Nike Sneakers Analysis

I was able to find a small dataset that has Nike shoes reviews and ratings in April 2020.
So I ran a simple analysis to find out the most popular sneakers and their ratings.

In [1]:
import pandas as pd
import numpy as np
import plotly.express as px
import plotly.graph_objects as go
pd.set_option('display.max_columns', None)
pd.set_option('display.max_rows', None)
In [2]:
df = pd.read_csv('nike2020.csv')

Getting rid of any unnecessary columns for the simplicity.

In [3]:
df.columns
Out[3]:
Index(['URL', 'Product Name', 'Product ID', 'Listing Price', 'Sale Price',
       'Discount', 'Brand', 'Description', 'Rating', 'Reviews', 'Images',
       'Last Visited'],
      dtype='object')
In [4]:
df.drop(columns=['URL', 'Listing Price', 'Sale Price', 'Discount', 'Brand', 'Images', 'Last Visited'], inplace=True)
In [5]:
df.head()
Out[5]:
Product Name Product ID Description Rating Reviews
0 Nike Air Force 1 '07 Essential CJ1646-600 Let your shoe game shimmer in the Nike Air For... 0.0 0
1 Nike Air Force 1 '07 CT4328-101 The legend lives on in the Nike Air Force 1 '0... 0.0 0
2 Nike Air Force 1 Sage Low LX CI3482-200 Taking both height and craft to new levels, th... 0.0 0
3 Nike Air Max Dia SE CD0479-200 Designed for a woman's foot, the Nike Air Max ... 0.0 0
4 Nike Air Max Verona CZ6156-101 Pass on the good vibes in the Nike Air Max Ver... 0.0 0
In [6]:
df.isna().sum()
Out[6]:
Product Name    0
Product ID      0
Description     3
Rating          0
Reviews         0
dtype: int64

Since there are duplicated product, I removed the duplicates using the groupby function. I used mean rating for any duplicated products, and sum of reviews for duplicacted products.

In [7]:
nike = df.groupby('Product Name').agg({'Rating':'mean', 'Reviews':'sum'}).reset_index()
In [8]:
nike.head()
Out[8]:
Product Name Rating Reviews
0 Air Jordan 1 Jester XX Low Laced 5.00 2
1 Air Jordan 1 Jester XX Low Laced SE 0.00 0
2 Air Jordan 1 Low 4.60 68
3 Air Jordan 1 Low SE 0.00 0
4 Air Jordan 1 Mid 2.25 61

First, I sorted the dataframe by the number of reviews rather than the rating.

In [9]:
top10reviews = nike.sort_values(by=['Reviews', 'Rating'], ascending=False)[:10]
In [10]:
fig = px.bar(top10reviews, x='Reviews', y='Product Name', 
             orientation='h', color='Rating', width=980, height=400,
             color_continuous_scale="Blues")
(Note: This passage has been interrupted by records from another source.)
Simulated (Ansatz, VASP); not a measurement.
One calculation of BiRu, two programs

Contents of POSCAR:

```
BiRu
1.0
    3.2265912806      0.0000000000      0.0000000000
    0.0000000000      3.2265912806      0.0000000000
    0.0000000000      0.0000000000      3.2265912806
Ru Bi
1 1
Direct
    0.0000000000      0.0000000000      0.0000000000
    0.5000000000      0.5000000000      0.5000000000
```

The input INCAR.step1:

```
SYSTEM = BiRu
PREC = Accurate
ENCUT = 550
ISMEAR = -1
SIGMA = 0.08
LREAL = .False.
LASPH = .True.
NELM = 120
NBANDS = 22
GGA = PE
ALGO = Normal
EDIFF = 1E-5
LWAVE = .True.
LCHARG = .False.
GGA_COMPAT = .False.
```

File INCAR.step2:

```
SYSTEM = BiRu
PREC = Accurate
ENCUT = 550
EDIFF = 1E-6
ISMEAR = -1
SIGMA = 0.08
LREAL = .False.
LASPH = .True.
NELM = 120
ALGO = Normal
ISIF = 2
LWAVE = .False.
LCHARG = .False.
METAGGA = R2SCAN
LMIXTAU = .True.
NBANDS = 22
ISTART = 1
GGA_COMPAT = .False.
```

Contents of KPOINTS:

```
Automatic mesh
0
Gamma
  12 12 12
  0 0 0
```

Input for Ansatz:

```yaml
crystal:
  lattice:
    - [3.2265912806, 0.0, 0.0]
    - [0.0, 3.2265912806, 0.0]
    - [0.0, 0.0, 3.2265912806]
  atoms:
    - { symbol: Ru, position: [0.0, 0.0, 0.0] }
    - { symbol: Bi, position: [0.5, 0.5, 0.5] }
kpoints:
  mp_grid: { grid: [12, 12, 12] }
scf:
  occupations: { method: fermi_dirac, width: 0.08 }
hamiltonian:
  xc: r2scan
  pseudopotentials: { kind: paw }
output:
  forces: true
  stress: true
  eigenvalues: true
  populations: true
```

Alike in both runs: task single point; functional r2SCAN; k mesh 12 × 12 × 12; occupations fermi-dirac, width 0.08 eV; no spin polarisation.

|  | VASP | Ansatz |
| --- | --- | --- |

fig.update_layout(template='none', yaxis={'categoryorder':'total ascending'},
                 title='Top 10 Nike Shoes in April 2020')
fig.update_xaxes(automargin=True, title_text='Number of Reviews', 
                 showline=True, linewidth=2, mirror=True, showgrid=False)
fig.update_yaxes(automargin=True, title_text='', showline=True, linewidth=2, mirror=True)
fig.show()

Air Jordan 10 Retro has the most reviews and the highest rating. And Nike Air Force 1 '07 has the second most reviews, but the worst rating of all top 10 reviewed products. Also, it seems like the Flyknit model has a very good rating overall.

Interestingly, Air Jordan 10 Retro was discontinued from NIKEiD, but Air Force 1 was continued.

Since this is a very small dataset, I will need bigger data and in-depth analysis to confirm.